Showing posts with label Wetherbee. Show all posts
Showing posts with label Wetherbee. Show all posts

Monday, February 22, 2021

Willow catkins show red and yellowish pushed out half an inch or more.


February 22

I measured the thickness of the frozen ground at the deep cut on the new Bedford road, about half-way up the hill. They dig under the frozen surface and then crack it off with iron wedges, with much labor, in pieces from three to six feet square. It was eighteen inches thick and more there thicker higher up, not so thick lower down the hill. 

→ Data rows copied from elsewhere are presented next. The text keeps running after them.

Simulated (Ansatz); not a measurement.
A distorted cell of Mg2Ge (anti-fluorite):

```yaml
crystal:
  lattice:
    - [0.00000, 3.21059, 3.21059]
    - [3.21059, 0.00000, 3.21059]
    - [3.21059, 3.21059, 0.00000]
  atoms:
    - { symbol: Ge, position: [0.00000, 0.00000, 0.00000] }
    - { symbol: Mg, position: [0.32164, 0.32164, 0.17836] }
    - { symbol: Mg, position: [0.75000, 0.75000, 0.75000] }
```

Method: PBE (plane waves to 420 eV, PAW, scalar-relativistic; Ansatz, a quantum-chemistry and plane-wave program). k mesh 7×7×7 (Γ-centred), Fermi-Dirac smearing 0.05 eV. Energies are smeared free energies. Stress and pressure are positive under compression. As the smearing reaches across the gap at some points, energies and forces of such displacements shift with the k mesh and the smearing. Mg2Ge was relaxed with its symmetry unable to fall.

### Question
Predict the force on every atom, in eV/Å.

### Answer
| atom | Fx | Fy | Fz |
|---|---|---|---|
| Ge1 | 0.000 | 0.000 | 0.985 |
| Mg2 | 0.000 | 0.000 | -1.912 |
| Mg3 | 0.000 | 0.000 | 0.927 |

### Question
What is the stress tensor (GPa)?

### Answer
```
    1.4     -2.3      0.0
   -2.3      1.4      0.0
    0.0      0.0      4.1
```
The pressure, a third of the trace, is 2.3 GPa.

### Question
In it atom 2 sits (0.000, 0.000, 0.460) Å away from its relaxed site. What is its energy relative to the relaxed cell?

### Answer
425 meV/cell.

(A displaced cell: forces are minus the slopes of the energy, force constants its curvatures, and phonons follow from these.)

Saw in Sleepy Hollow a small hickory stump, about six inches in diameter and six inches high, so completely, regularly, and beautifully covered by that winkle-like fungus in concentric circles and successive layers that the core was concealed and you would have taken it for some cabbage-like plant. This was the way the wound was healed. The cut surface of the stump was completely and thickly covered. 

Our neighbor Wetherbee was J. Moore's companion when he took that great weight of pickerel this winter. He says it was fifty-six pounds in Flint's, in one day, and that four of them weighed eighteen pounds and seven ounces. 

February 22, 2020

My alder catkins in the pitcher have shed their pollen for a day or two, and the willow catkins have pushed out half an inch or more and show red and yellowish.

H. D. Thoreau, Journal, February 22, 1854


The frozen ground at the deep cut on the new Bedford road. See January 9, 1856 ("In passing through the deep cut on the new Bedford road, I saw that a little sand, which was pretty coarse, almost gravel, had fallen from the bank, and was blown over the snow, here and there.")

That winkle-like fungus in concentric circles and successive layers. See October 10, 1858 ("The simplest and most lumpish fungus has a peculiar interest to us, compared with a mere mass of earth, because it is so obviously organic and related to ourselves, however mute . . . T]he humblest fungus betrays a life akin to my own. It is a successful poem in its kind.")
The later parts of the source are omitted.